Q: Rahul, please talk to us about the data value chain (DVC) concept. Could you explain what you mean and what do you see as the gaps within that value chain? 


Rahul: The first  Global Nutrition Report released in 2014 delivered a strong message that the nutrition needed a ‘data revolution’ because the world lacked sufficient data to track progress against global targets and monitor key deficiencies that hinder development. The conversation was focused on collecting new data primarily. At the foundation and with several partners,

we felt that we needed to think more holistically and transformative about the way we think about data. It’s not just about collecting more data more often. There are instances where we have a lot of data, but it is not being used because of quality, because of the way the data is presented, or because of the applicability to program and policy decision makers. We took this concept of a value chain and thought about how we could position data across it. 

The value chain considers data prioritization, how data is collected and curated, how data is analyzed and visualized, and then ultimately, how that data is interpreted and used. When we analyzed the problem against the value chain, we realized that the nutrition data ecosystem — like other aspects of the nutrition sector — is quite fragmented. With our Nutrition strategy here at the foundation, we are making investments along each of the steps in that value chain with the ultimate goal of improving the quality, availability, and use of data for progress tracking and decision-making.

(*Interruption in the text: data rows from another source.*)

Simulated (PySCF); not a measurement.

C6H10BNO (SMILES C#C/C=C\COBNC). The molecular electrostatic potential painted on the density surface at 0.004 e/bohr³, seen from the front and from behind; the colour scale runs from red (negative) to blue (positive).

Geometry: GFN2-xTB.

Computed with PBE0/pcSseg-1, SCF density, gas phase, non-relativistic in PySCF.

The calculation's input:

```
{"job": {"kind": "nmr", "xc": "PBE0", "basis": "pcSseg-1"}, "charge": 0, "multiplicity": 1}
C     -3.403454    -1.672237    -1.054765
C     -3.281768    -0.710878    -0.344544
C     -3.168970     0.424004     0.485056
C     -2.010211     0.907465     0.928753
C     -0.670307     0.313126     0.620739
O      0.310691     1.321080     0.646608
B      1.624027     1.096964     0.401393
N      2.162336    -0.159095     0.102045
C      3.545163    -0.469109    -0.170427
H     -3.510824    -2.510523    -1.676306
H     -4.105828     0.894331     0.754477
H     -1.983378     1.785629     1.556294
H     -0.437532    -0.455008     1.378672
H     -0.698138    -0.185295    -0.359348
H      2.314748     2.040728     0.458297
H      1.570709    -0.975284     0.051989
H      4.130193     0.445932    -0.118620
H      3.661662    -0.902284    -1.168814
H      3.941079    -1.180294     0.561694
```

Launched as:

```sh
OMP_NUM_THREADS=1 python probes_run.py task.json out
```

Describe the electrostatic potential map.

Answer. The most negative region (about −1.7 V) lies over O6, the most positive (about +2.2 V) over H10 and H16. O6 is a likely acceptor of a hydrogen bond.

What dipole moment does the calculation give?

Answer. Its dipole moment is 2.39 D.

Q: Along this general theme, what do you see as the main barriers in working in data and measurement within nutrition?


Rebecca: One of the big barriers is that systems are built in fragmented ways – often in response to a very particular need. They become the systems that we need to build on and it can be really difficult for the people already entrenched in the systems to step back and to think about how they can be holistically improved. Another struggle is that we lack technical guidance. We often do not have a lot of evidence underlying recommendations about what to measure and how to measure it. Measurement can be really costly. In a resource limited context, it’s hard to justify investing in M&E if we do not have confidence that we are measuring the right things in the right way. There is also a vacuum of technical resources in terms of having the people with the statistical, data-collection, and quantitative skillsets to implement.


Q: What do you see as the role of development partners in addressing some of these gaps along this continuum of data along the value chain?


Ellen: The development partners include a diverse group, ranging from civil society organizations (CSOs) to the technical support organizations, to the UN, as examples. Each type of partner has a role to play. For example, civil society should be demanding data for accountability. Technical partners and academia should be generating global public goods that can help countries design, deliver, and monitor policies and programs. UN agencies, such as WHO and UNICEF, have normative roles and responsibilities, including providing guidance, not only on what interventions are effective, but also how to measure delivery readiness, coverage, and quality. Data often falls through the cracks. People are not out there advocating for costed data plans to make sure countries have both technical capacity and financial resources to measure what needs to be measured across a spectrum of issues.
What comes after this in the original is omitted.